Lange in 1936
Dorothea Margaretta Nutzhorn
May 26, 1895
Hoboken, New Jersey, U.S.
|Died||October 11, 1965 (aged 70)|
|Known for||Documentary photography, photojournalism|
Dorothea Lange (May 26, 1895 – October 11, 1965) was an American documentary photographer and photojournalist, best known for her Depression-era work for the Farm Security Administration (FSA). Lange's photographs influenced the development of documentary photography and humanized the consequences of the Great Depression.
Dorothea Margaretta Nutzhorn was born on May 26, 1895, at 1041 Bloomfield Street, Hoboken, New Jersey to second-generation German immigrants Heinrich Nutzhorn and Johanna Lange. She "grew up on Manhattan’s Lower East Side ... and attended PS 62 on Hester Street, where she was one of the only gentiles — quite possibly the only — in a class of 3000 Jews."

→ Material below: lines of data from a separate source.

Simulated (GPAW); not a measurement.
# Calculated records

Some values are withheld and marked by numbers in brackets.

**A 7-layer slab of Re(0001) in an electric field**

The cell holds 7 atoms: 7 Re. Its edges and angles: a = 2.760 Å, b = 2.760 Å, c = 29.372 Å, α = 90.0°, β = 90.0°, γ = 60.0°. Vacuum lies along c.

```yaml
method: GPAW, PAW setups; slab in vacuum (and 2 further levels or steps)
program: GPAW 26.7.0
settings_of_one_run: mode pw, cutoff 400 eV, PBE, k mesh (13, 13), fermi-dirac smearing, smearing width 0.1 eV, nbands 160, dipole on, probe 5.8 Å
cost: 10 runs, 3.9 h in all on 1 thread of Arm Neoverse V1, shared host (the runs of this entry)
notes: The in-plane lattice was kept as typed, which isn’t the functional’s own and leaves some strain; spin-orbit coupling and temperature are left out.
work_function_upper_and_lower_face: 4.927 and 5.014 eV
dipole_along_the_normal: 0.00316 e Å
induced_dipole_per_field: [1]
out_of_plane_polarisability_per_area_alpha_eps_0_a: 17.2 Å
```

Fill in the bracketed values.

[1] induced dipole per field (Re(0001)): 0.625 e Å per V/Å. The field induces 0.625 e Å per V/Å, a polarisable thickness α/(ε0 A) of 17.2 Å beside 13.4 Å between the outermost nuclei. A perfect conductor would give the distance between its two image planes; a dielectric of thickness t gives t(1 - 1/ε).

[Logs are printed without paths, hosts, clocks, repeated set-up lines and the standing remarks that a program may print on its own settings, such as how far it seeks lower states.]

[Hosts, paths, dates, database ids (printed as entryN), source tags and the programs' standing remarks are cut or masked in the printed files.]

She had a younger brother, Martin. She dropped her middle name and assumed her mother's maiden name after her father abandoned the family when she was twelve years old, one of two traumatic events early in her life. The other trauma was her contraction of polio at age seven, which left her with a weakened right leg and a permanent limp. "It formed me, guided me, instructed me, helped me, and humiliated me," Lange once said of her altered gait. "I've never gotten over it, and I am aware of the force and power of it."
Lange graduated from the Wadleigh High School for Girls, and although she had never operated or owned a camera, she was adamant that she would become a photographer upon graduating from high school. Lange was educated in photography at Columbia University in New York City in a class taught by Clarence H. White. She was informally apprenticed to several New York photography studios, including that of the famed Arnold Genthe. In 1918, she left New York with a female friend to travel the world, but was forced to end the trip in San Francisco due to a robbery, and settled there, working as a photograph finisher at a photographic supply shop, where she became acquainted with other photographers and met an investor who aided in the establishment of a successful portrait studio. This business supported Lange and her family for the next fifteen years. In 1920, she married the noted western painter Maynard Dixon, with whom she had two sons, Daniel, born in 1925, and John, born in 1930.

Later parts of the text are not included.